When it was still under construction, Fifield’s home was featured in a 2017 Preservation in Print article and in a PRC Beams & Brews event. Now that the renovation is largely complete — though Fifield still is working on the kitchen’s design and hasn’t begun furnishing the home yet — it’s a good time to check in with her to see how historic preservation methods helped her create an environmentally sensitive home.

“To me, luxury is creating a sanctuary in the French Quarter,” Fifield said. “I wanted a stripped back home, uncluttered, functional, serene, that smells of lemon from the neighboring Magnolia trees in May; the sound of the falling water from the original fountain; the croaking frogs trolling for a partner; the birdsong of the turtle doves returning to my porch. All of this landscape and the sounds of life echoing in my courtyard could have been lost. By using sustainable systems, you can hear again natural sounds that the old-style mechanical systems would have drowned out.”

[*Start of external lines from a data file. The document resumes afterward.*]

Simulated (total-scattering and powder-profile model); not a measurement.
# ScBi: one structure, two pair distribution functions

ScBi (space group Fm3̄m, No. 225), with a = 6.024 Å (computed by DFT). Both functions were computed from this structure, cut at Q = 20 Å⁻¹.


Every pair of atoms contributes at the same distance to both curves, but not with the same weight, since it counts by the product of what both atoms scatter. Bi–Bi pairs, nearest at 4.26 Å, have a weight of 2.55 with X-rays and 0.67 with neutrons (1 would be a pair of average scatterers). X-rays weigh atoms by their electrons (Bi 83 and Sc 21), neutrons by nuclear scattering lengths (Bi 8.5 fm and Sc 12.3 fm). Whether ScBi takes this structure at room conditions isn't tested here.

This spring, the PRC is hosting a series of events focused on issues related to climate change and historic preservation.

Light from the hallway casts long shadows into the third-floor living room. The room serves as Fifield’s personal retreat, art studio and yoga space. The windows offer a panoramic view of the French Quarter rooftops and the Central Business District skyscrapers. Photo by Chris Granger.

 

Historic bones

Like many modern homeowners today, Fifield can control almost every mechanical system in her house — lighting, security, temperature, speakers, fans — with just a touch of a button on her phone. But what’s more remarkable than the property’s highly energy-efficient technology is the fact that it’s virtually invisible in a house built in the 1830s by William Montgomery, a businessman who served under Andrew Jackson in the Battle of New Orleans.

During the nearly two centuries that it has stood on Esplanade Avenue, the property has evolved with the generations, conforming to meet its various owners’ needs. When Fifield bought it in 2015 — after reading about it in a New York Times real estate listing — the three-story, 4,965-square-foot house had been carved up into five apartments. The grand side hall was painted a tangerine hue, and the first-floor double parlors were divided into living space, a kitchen and bathroom.

In various spots, ceilings had been furred down to accommodate duct work and wiring, and many of the home’s original architectural elements had been covered over or altered.

Working with partner and local contractor Andy Scott and with architect Daniel Zangara, Fifield began an extensive three-year renovation to strip away decades of changes and restore the property to its original grandeur as a single-family home.

During the demolition, Fifield and Scott removed walls and finishes from more recent eras, and, like reading tree rings, started to uncover the home’s original design. To help with that process, Fifield brought in Cypress Building Conservation, which conducted a materials analysis to determine the original floorplan, the original interior and exterior finishes, and to chronicle the property’s history.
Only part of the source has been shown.